LOS ANGELES (FOX 11) - A new app that launched Tuesday in the greater Los Angeles area gives users instant access to information about real-time crime and other emergency situations in their immediate surroundings.
The app, called Citizen, was created as a user-powered public safety network designed to open the 911 and emergency response systems of cities, providing crime and safety alerts, real-time incident updates, and live user-generated video streams of the incidents reported to 911.
"Instead of just first responders getting these alerts -- knowing why the helicopter is overhead, knowing why the police tape is in your neighborhood, now all of us get to know," Andrew Frame, the Founder and CEO of Citizen told FOX 11 in an interview on Tuesday.
So how does it work? Citizen's central operations team monitors a variety of publicly available information -- such as police scanner chatter -- and pushes out notifications to users within a certain radius of the crime and other emergency incidents. All of the incidents in the Citizen app have already been reported to 911, according to the company.
Listen to Peter Donald, the app's head of policy and communication, talk about the launch of the app on the Olympic & Bundy Podcast:
"We're not telling [users] what to do. If you see a man drowning or woman and you're a great swimmer we're not telling you to jump in or not jump in. We're simply creating transparency," Frame said. "We are asking you not to do anything unsafe and to use common sense with this information."
The central operations team is a compiled group of analysts with writing and public safety backgrounds who are "trained to make on-the-fly decisions about what goes into the app based on complex criteria," the company's website states.
"What chance do crime and corruption have when technology unites the forces of good?" the company said in the app's promotable video.
"The purpose was to use technology to do something, hopefully good, for the world. And to help people and so -- the stories that fuel us are the people getting help," the company's CEO added.
The Citizen App has many success stories, following its launch in other cities such as New York, San Francisco and Baltimore. A user in New York credited the app for alerting him about a fire in his own apartment building, according to the New York Post.

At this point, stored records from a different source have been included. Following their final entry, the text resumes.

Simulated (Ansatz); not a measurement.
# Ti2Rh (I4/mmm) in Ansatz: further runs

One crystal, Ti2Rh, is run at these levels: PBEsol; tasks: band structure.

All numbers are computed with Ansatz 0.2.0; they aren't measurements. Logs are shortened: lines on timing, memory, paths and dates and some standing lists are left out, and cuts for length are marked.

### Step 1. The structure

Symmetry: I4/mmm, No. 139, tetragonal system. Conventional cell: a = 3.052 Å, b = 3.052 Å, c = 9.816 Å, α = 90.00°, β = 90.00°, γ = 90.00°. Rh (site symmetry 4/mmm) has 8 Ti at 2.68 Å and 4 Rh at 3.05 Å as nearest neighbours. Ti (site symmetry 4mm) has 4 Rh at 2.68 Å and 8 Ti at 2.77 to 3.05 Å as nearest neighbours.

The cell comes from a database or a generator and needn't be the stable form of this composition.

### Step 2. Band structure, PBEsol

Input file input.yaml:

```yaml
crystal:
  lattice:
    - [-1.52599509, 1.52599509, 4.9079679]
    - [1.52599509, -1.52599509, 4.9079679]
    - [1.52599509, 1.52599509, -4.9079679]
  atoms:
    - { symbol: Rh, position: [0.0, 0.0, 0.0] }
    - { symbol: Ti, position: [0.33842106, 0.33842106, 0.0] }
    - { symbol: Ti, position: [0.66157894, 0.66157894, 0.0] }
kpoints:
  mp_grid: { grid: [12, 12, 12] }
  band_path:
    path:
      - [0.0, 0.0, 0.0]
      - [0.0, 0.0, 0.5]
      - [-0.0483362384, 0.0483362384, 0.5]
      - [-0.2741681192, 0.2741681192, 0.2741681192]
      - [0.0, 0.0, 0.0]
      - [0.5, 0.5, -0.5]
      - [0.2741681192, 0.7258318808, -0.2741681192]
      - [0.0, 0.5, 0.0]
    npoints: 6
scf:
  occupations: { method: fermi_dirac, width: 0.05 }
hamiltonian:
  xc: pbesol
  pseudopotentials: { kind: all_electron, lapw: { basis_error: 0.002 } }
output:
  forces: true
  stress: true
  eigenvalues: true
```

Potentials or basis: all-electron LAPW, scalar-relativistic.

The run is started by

"The notification I saw instantly brought me out of the hazy fog of sleep: 'NEARBY INCIDENT' Report of Apartment Fire at 385 Fort Washington Ave,'" Dan Humphrey said, according to the publication. "I took a breath and looked down at the app again to confirm: this was my address."
Humphrey said he was able to quickly wake and alert his friends, allowing them to exit the building safely before the fire was extinguished.
"It's tough to say how much worse things could have been without the professionals at FDNY and the prompt notifications from the team at Citizen," he said.